Big Sur Spirituality Quotes

How we cite our quotes: Citations follow this format: (Chapter.Paragraph)

Quote #4

If someone's to ask him "Let's drive to New York" he'd jump right for it without a word -- On a sort of a pilgrimage, see, with all that youth, us old f***s oughta take a lesson from him, in faith too, he has faith, I can see it in his eyes, he has faith in any direction he may take with anyone just like Christ I guess. " (14.3)

Jack finds God in the strangest of places – from the sacred mule to the pool shark teenager.

Quote #5

My old thoughts about the silt of a billion years covering all this and all cities and generations eventually is just a dumb old thought, "Only a silly sober fool could think it, imagine gloating over such nonsense" (because in one sense the drinker learns wisdom, in the words of Goethe or Blake or whichever it was "The pathway to wisdom lies through excess') – But in this condition you can only say "Wisdom is just another way to make people sick" (21.15)

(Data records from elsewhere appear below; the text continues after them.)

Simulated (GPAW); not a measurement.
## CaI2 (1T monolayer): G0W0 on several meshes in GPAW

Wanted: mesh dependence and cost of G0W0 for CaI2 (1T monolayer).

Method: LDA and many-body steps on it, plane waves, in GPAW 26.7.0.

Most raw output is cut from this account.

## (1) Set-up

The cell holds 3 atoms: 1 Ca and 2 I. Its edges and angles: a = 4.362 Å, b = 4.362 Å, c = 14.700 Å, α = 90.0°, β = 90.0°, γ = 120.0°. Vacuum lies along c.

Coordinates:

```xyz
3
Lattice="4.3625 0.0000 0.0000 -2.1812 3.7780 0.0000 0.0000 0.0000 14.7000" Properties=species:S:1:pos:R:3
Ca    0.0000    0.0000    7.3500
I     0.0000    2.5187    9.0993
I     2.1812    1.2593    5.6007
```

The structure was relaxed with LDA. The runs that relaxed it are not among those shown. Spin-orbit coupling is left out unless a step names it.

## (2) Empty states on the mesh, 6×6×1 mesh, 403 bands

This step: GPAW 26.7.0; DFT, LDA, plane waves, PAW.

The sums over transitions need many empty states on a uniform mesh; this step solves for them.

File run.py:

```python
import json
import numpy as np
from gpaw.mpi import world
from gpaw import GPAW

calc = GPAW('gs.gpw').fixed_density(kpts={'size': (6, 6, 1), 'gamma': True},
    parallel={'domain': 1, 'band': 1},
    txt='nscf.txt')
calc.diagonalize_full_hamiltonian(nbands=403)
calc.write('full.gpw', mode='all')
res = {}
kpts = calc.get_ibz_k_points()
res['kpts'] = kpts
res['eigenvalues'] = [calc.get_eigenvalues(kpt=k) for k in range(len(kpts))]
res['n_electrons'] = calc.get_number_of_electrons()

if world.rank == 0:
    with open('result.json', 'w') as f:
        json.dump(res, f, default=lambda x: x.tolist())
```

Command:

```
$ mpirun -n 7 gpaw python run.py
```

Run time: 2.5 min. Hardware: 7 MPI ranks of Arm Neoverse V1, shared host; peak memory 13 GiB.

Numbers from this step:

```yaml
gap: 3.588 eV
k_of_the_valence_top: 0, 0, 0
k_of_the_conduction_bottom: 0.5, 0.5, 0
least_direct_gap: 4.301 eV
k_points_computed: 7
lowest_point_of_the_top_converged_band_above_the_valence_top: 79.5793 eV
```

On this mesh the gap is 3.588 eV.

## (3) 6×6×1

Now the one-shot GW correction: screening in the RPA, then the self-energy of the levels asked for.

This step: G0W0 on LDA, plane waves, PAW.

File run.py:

Until the novel's climax, Jack's delirium tremens convince him that his spiritual and literary pursuits have been fruitless. He must discover something in the final fit at Big Sur that leads to his conclusion that "there's no need to say another word."

Quote #6

And by God their little sweet five year old girl who is such a pleasant sight to see as she goes jongling and jiggling through the fields to look for flowers, everything to her is perfectly new beautiful primordial Garden of Eden morning here in this tortured human canyon (23.1)

Even in his delirious despair, Jack can still find beauty – and spirituality (hence the Garden of Eden reference) in the innocence of a little girl. This is consistent with Sal and Dean's behavior in On the Road; remember the little Indian girl in Mexico?